A brief prologue of shelled streets and a Syrian refugee camp sets the tone for the reluctant emigration of Ahmad (Ahmad Chahrour), a Syrian man who has fled his country and landed in New Jersey. Ahmad is no longer young and he is alone, living first in a basement apartment and then on his friend Mohammad’s couch. Mohammad (Mohammad Dagman) teases him with a saying from home: “Once there was a guy from Lattakia who entered a race alone but came in second.” It’s an apt parable for Ahmad’s new life, which involves a purgatorial succession of jobs which come and go. He works at a gas station, a leather factory and a construction site, all while dreaming of a more autonomous career as a taxi driver.
The Winds that Scatter delves bravely into the topical morass of an ailing post-9/11 economy and the hardships that immigrants face within it. Then it goes further, conveying the solitary restlessness of Ahmad in long takes and sure-footed digressions. Ahmad’s material circumstances are on the decline, but his existential difficulties threaten to overwhelm him. His power to choose what kind of life he can live has been taken from him, and the film meditates on the private moments of a man paralyzed by ennui. Ahmad’s Syrian friends and acquaintances have plenty of advice for him, much of which he ignores. He says he will ask about a job in a deli but then doesn’t. He works briefly in a jewelry store with Mohammad but stops when a young American coworker joins them and sells the baubles more easily, saying, “I am not here to compete with a boy.” Mohammad asks him what he will do instead, and Ahmad replies, “I will think about it later”. When a boss sends him and a co-worker to the store for cement, Ahmad stops to look at a lake, touching its sandy bottom. He tries to get his coworker to join him in this moment of revelry, but the other man declines his invitation to intimacy.

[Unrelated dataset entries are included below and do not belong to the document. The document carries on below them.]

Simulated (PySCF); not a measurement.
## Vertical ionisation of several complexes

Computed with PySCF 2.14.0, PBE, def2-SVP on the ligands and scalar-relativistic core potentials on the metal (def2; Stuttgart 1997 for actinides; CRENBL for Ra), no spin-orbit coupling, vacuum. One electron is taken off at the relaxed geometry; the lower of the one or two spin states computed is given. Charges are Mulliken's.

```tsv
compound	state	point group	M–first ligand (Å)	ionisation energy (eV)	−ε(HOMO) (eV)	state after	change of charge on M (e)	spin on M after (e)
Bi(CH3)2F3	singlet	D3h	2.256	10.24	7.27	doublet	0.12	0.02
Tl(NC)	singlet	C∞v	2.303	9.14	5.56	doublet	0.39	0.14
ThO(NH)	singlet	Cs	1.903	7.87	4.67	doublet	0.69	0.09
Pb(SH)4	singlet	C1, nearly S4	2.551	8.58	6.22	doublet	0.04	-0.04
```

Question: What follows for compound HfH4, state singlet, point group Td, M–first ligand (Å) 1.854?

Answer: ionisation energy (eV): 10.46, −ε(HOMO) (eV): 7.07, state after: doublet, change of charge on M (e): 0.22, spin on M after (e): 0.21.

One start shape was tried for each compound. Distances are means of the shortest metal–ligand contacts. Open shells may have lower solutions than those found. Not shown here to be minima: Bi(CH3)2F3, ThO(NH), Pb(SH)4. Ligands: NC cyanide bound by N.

Director Christopher Jason Bell collaborated with actors Ahmad Chahrour and Mohammad Dagman on the script for The Winds that Scatter, incorporating some of their experiences, and the film is rich and complex even when its characters are feeling bored and alienated. The film is quietly self-assured and fine-tuned, turning Ahmed’s restrained delight at finding an abandoned structure in the woods into an emotional crescendo. Bell draws us into his character’s inner life to such an extent that when Ahmed stops and stares in wonder at the scene of a generic New Jersey office park, we’re right there along with him, with awe and appreciation.